‘’If you’re the smartest person in the room, you’re in
the wrong room’’
----Marissa Mayer
Jelani Aliyu is the Nigerian with
design skills wonderful enough to have crafted the 2007-unveiled Chevrolet Volt
for American auto powerhouse, General Motors—a company he joined after creative
design studies in Detroit. This feat by the Kaduna State born Nigerian covered the globe, and
recently the government of Aliyu’s
fatherland, headed by President Muhammadu Buhari has announced a heightened (he was
named member of the order of the federal republic, MFR, in 2012) recognition of the creative skills of their kinsman by
naming him a director-general to oversee
the responsibilities of the Nigerian Automotive Design and Development Council
(NADDC)---a governmental body to craft needed policies aimed at developing its
local auto industry.
To every well-meaning African, this
is a more-than well-deserved appointment and so it’s been kudos to Aliyu since
the time of the announcement. However, consistent with the very high standards
of performance we promote here, one cannot help but take yet another look at
this offer to Aliyu. Our worry is not on the genuineness of the intent behind
the appointment, but that of Aliyu’s acceptance. Ordinarily, and for majority
of human beings on earth, the world is one huge civic studies classroom where
patriotism and the love for fatherland should trump and guide one’s ultimate
life choices and decisions. Aliyu, after
attaining such an enviable height, outside the shores of his birth country,
should therefore come home to ‘’help grow’’ his fatherland.
If the South African born
entrepreneur, Elon Musk, was a good beneficiary of this civic studies lesson he
probably should have moved Tesla and Spacex to Pretoria, Cape Town, or
Bloemfontein (South Africa’s capital cities). Accordingly, the late C. K
Prahalad (1941—2010) of the Ross School of Business, University of Michigan,
Nitin Nohria, and Rakesh Khurana of the
Harvard Business School; Satya Nadella(Microsoft’s
CEO) and Sundar Pichai (Googles Inc CEO); all of Indian origin certainly did fail their civic studies examinations otherwise what are all of
them still doing in the United States (working for American organisations)?

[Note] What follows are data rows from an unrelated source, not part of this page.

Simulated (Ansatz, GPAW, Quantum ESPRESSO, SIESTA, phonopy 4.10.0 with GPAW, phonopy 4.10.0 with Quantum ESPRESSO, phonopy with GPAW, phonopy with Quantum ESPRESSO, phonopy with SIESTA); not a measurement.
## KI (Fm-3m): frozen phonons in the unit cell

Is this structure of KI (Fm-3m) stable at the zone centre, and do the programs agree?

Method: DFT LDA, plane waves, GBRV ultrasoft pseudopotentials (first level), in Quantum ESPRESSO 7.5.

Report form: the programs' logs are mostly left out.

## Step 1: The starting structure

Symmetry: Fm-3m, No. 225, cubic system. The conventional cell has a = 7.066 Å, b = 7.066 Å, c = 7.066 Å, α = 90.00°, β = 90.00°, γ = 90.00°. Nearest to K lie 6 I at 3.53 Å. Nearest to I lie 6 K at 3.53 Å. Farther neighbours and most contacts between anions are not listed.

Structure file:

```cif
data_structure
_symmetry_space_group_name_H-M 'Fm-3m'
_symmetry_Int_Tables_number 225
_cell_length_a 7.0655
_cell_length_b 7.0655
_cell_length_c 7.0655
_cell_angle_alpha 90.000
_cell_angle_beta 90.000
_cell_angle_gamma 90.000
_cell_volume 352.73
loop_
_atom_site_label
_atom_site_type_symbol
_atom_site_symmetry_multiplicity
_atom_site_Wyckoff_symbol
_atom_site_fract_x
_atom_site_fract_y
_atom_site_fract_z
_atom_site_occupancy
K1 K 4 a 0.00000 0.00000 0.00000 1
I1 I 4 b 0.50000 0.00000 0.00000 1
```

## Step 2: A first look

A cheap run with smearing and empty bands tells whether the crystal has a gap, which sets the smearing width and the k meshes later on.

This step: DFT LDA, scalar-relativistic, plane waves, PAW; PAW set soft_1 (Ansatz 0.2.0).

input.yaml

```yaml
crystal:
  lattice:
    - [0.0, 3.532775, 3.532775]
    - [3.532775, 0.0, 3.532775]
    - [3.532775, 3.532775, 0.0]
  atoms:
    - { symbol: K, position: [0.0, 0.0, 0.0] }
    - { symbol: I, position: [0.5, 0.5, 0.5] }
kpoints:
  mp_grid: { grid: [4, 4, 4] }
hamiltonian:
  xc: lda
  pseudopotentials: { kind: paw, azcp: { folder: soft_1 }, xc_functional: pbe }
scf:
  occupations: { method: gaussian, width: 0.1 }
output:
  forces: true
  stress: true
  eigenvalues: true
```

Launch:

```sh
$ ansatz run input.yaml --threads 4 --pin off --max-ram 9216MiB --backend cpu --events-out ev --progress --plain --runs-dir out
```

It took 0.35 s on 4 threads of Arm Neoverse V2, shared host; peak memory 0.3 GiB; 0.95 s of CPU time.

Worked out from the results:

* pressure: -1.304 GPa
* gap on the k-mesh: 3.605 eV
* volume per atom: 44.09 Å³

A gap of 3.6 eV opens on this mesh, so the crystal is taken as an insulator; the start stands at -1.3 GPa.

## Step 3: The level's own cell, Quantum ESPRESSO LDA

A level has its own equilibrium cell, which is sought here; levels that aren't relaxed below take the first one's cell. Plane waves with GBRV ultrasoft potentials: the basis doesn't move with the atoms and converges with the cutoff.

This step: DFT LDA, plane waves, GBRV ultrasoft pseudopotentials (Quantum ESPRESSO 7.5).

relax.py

It is not that ‘’serving’’ or
‘’helping’’ to grow one’s fatherland is a wrong thing to do; it is simply that
only those who continually strive to grow are better situated to competitively
grow their fatherland. My one question, then, is, ‘’is Aliyu coming to Nigeria
on retirement’’? Will leaving General Motors for his Nigerian job grow or take
away from his already acquired design skills? If it is merely to help craft
auto development and design policies for Nigeria (which for the most part will
amount to compiling a catalogue) will it not be better for him to remain with
General Motors and do this on advisory basis or better still outrightly reject
the appointment?
For super talented people like Aliyu,
they move from one organisation to another because they are getting bored with
their former organisation due to new directions/policies that demotivate them
or that their former roles no longer satisfy their hunger for better
challenging tasks and responsibilities. In either case they primarily seek for
a ‘’culture-fit’’ before the movement; and this they understand as the degree
to which they seamlessly mesh with the (new) organisation’s direction
(mission/vision), and the team of other associates.
One thing these super talented people all know
is that the character of super performance embedded in their beings can only
bring about best results when this character gets challenged alongside their
types. For instance, when Franz von Holzhausen, Tesla’s design chief joined Tesla(the
world’s most innovative electric carmaker) in 2008 he was fascinated by its
mission ,’’To accelerate the world’s transition to electric vehicles’’---one
that was not caused to be as real for all his years at Volkswagen, General
Motors, and Mazda (before coming over to Tesla). In an interview with Green Car Design, he spoke of his boss
thus, ‘’the thing about Elon is he is a physicist and engineer, and his best
thinking centres around innovation. What he is---is approachable. At the end of
the day he realizes that a good design is essential to connecting with
consumers and he wants to succeed in that….he empowers us and he has a firm
side too’’.
If Aliyu’s coming to Nigeria was to
join an ambitious local carmaker to help make globally competitive cars through
design that would have been a plus both to the growth of his skills and the
country, to the extent his presence could attract other needed A+ talents in
the industry. I do not see his new job
as capable of doing this not because I am a pessimist but because Nigeria’s auto-industry
lacks the kind of entrepreneurship that will bring out the best in Aliyu,
unless he decides to become that needed entrepreneur.
Aliyu knows better than many
outsiders of the industry that Ford Motors and General Motors (the one he
designed for) were better placed in terms of financial power and size of
business than Tesla to influencing auto industry policies in the United States.
He also knows that such policies never created Tesla, and they never created
the Mercedes brand. Again, what is Jelani Aliyu coming to do in Nigeria as the
DG of NADDC? Only Aliyu, and time will tell.